Samsung Galaxy S III
The ultimate Android?
The many headline features include S Voice, Samsung’s answer to Siri. It lacks Apple’s finesse or wit, and is erratic at best. Commands to send a text message were efficiently handled but took more time than typing them would have. And of course you need strong data connection to make it work at all.
The Smart Screen function reads you while you read
Plus, as soon as it’s had enough, it turns off to let you wake it with a cheery “Hello Galaxy”. Voice recognition is growing in its importance but its capabilities have yet to match up to desires.
Lots of the innovations, could be called a bit gimmicky. But they’re also very cool. Like Direct Dial. When you’re looking at a contact’s details on screen, the phone’s motion sensors spot when you raise it to your head and dials your contact automatically. This works well, though be advised that if there are several phone numbers on a contacts page that it will call the first number it detects.
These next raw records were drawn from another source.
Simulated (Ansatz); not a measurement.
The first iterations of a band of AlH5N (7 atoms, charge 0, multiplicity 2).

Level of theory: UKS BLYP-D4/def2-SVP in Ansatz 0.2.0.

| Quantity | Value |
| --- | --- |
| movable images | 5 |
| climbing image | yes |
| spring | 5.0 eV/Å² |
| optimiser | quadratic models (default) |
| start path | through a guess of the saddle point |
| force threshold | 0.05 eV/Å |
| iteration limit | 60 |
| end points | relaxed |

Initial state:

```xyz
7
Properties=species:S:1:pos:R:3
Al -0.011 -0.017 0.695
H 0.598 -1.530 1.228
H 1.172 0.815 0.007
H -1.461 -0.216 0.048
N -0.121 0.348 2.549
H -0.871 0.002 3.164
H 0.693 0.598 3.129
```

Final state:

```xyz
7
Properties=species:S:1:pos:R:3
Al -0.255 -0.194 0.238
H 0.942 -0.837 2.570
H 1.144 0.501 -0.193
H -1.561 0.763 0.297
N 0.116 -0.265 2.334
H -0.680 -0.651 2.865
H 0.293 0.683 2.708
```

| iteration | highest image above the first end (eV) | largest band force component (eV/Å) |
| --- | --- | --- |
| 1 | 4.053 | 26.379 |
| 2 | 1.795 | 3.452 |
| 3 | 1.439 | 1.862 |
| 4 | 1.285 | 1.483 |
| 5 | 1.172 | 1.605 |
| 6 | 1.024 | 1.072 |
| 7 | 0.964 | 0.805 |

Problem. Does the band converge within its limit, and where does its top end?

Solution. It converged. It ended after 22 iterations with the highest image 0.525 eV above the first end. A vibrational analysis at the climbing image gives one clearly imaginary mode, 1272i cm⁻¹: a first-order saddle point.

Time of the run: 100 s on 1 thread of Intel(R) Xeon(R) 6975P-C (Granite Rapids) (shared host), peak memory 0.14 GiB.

Motion options and high flying AnTuTu score
Or take Smart Stay which is really just a clever way to turn the screen off, or not. Every 15 seconds or more, the front facing camera checks to see if it can see your sparkling eyes. No sign and the display is dimmed. This is handy if you’re studying a web page at length and don’t want to keep touching the screen to keep it on. Again, it’s a small thing but it somehow makes for an intimate relationship with the phone.
Dripping with features
Then there are the features that haven’t found their moment yet. Like S Beam, which is like Ice Cream Sandwich’s Android Beam but with the added goodness of Wi-Fi Direct on top of NFC. It means you can transfer big files, even video, wirelessly from one phone to another at high speed. For now it only works between Galaxy S IIIs, though there is Android Beam for other ICS blowers.